Another interest rate cut looks less likely after annual inflation unexpectedly jumped to 2.7 per cent, the highest level in two years.
The prospect of another interest rate cut just became more difficult after the inflation rate unexpectedly jumped to its highest level in two years.
However, economists do not expect the Reserve Bank of Australia (RBA) will be in any rush to lift the cash rate while faced with rising unemployment.
Other new data on Wednesday showed consumer confidence slipped to a six-month low, undermined by last week’s report showing a shock loss of 22,600 jobs in December.
The consumer price index jumped by 0.8 per cent in the December quarter, almost double the rate expected by economists.
This pushed the annual rate of inflation to 2.7 per cent from 2.2 per cent previously and into the top half of the RBA’s two to three per cent target band.
Treasurer Joe Hockey said Labor’s carbon tax was still having an impact on prices.
“Labor senators should stop standing in the way of cost-of-living relief for Australian families and vote to repeal the carbon tax when parliament resumes,” Mr Hockey said in a statement.
But shadow treasurer Chris Bowen said the government had no economic plan to reduce cost-of-living pressures.
“A return to higher interest rates would squeeze family budgets and increase mortgage stress,” Mr Bowen said in a statement.
The Australian Bureau of Statistics recorded strong price rises for fruit and vegetables, domestic and international holiday travel, and tobacco.
Falling petrol prices partly offset these increases.
Underlying measures of inflation, which the central bank watches more closely for interest rate decisions, spiked by 0.9 per cent on average in the December quarter to 2.6 per cent annually.
“With inflation past its trough, we remain of the view that the RBA is unlikely to cut rates further and that hikes may be needed later this year,” HSBC Australia and New Zealand chief economist Paul Bloxham said in a note to clients.
However, other economists, such as Westpac chief economist Bill Evans, are not convinced the RBA is finished lowering the cash rate.
“Households are losing a little confidence, the labour market remains very difficult and the confidence boost around housing may be peaking,” Mr Evans said.

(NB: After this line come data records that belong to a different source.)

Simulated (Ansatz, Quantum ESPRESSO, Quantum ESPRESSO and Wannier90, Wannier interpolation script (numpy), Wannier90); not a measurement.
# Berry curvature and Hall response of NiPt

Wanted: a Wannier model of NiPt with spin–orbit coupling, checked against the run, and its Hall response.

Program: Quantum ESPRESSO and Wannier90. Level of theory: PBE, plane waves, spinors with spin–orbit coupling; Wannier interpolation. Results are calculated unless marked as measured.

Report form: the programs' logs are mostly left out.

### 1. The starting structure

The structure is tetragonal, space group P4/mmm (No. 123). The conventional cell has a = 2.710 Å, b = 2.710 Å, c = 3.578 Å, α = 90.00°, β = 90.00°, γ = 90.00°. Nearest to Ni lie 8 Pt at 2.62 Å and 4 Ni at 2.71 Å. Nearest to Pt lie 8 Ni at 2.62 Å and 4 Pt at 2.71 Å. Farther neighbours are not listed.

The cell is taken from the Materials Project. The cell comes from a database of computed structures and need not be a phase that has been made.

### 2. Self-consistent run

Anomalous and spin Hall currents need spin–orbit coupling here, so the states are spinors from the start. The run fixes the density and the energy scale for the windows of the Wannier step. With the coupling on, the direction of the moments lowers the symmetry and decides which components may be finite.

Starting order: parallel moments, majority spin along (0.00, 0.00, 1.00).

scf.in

“(It) is all consistent with the eventual need for further relief.”
Mr Evans was releasing the latest Westpac-Melbourne Institute consumer sentiment index, which fell by 1.7 per cent in January, and stands at its lowest level since July and 6.6 per cent down since the September federal election.
But even without the latest data, Mr Evans was certain the RBA would hold rates steady at its first board meeting of the year on February 4 “amidst improving optimism around the world economy”.
The International Monetary Fund has made a modest upgrade to its global growth forecast in an update of its World Economic Outlook.
It now expects growth of 3.7 per cent this year, up from 3.0 per cent in 2013.
Mr Hockey described the report as “cautiously encouraging”.